Let $1 + \frac{1}{3^3} + \frac{1}{5^3} + \frac{1}{7^3} + \dots=s$, show that then $\sum_1^\infty\frac{1}{n^3}=\frac{8}{7}s$

Question

Let $1 + \frac{1}{3^3} + \frac{1}{5^3} + \frac{1}{7^3} + \dots=s$, show that then $\sum_1^\infty\frac{1}{n^3}=\frac{8}{7}s$.

This is the last part of a problem that I am working on. So far, we have shown that the cosine series for $x^2$ is

$x^2=\frac{\pi^2}{3}+4\sum_1^\infty (-1)^n\frac{\cos(nx)}{n^2}$

The sine series for $x^2$ is

$x^2=2\pi\sum_1^\infty(-1)^{n+1}\frac{\sin nx}{n}-\frac{8}{\pi}\sum_1^\infty\frac{\sin ((2n-1)x)}{(2n-1)^3}$

The sine series for x is

$x=2(\sin x -\frac{\sin 2x}{2}+ \frac{\sin 3x}{3}-\dots)$

and using the above we got that

$\frac{\pi^3}{32}=1 - \frac{1}{3^3}+\frac{1}{5^3}-\frac{1}{7^3}+\dots$.

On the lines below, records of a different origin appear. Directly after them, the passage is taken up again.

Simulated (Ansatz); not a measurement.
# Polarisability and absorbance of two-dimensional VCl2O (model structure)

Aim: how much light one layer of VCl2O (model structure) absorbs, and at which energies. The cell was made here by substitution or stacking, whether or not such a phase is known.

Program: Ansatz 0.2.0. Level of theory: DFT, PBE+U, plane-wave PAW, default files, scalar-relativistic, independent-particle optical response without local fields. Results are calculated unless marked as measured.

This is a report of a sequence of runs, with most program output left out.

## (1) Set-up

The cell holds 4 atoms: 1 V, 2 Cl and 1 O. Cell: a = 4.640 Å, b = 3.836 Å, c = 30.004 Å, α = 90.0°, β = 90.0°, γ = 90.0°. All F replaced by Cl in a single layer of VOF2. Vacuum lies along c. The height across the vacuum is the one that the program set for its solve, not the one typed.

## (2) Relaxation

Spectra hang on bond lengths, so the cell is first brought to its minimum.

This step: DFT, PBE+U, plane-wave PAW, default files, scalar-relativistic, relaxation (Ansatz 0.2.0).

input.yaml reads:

Not sure if any of this matters, I just don't know how to use this information to solve the last part. I don't really know if this information is needed at all, but I assume it is.

Answer 1

\begin{align*} \sum_1^{\infty} \frac 1 {n^3} &= \sum_{\text{even}} \frac 1 {n^3} + s \\ &= \sum_1^{\infty} \frac{1}{(2k)^3} + s\\ &= \frac 1 8 \sum_1^{\infty} \frac 1 {k^3} + s \end{align*}

Rearrange for the desired result.

Answer 2

Let $\sum_{n=1}^\infty \frac{1}{(2n-1)^3}=s$, then we have \begin{eqnarray*} \sum_{n=1}^\infty \frac{1}{n^3} &=& \sum_{n=1}^\infty \sum_{m=0}^\infty \frac{1}{(2n-1)^3} \frac{1}{2^{3m}} \\ &=& \sum_{m=0}^\infty \frac{1}{8^m} \sum_{n=1}^\infty \frac{1}{(2n-1)^3} \\ &=& \frac{1}{1-\frac{1}{8}} s \\ &=& \frac{8}{7} s \end{eqnarray*} Where we first count all odd numbers, then the numbers divisble by $2$ but not $4$, then divisble by $4$ not $8$ et cetera. This gives us the sum over $m$ in the first line.
And we may switch order of summation as we sum only positive numbers.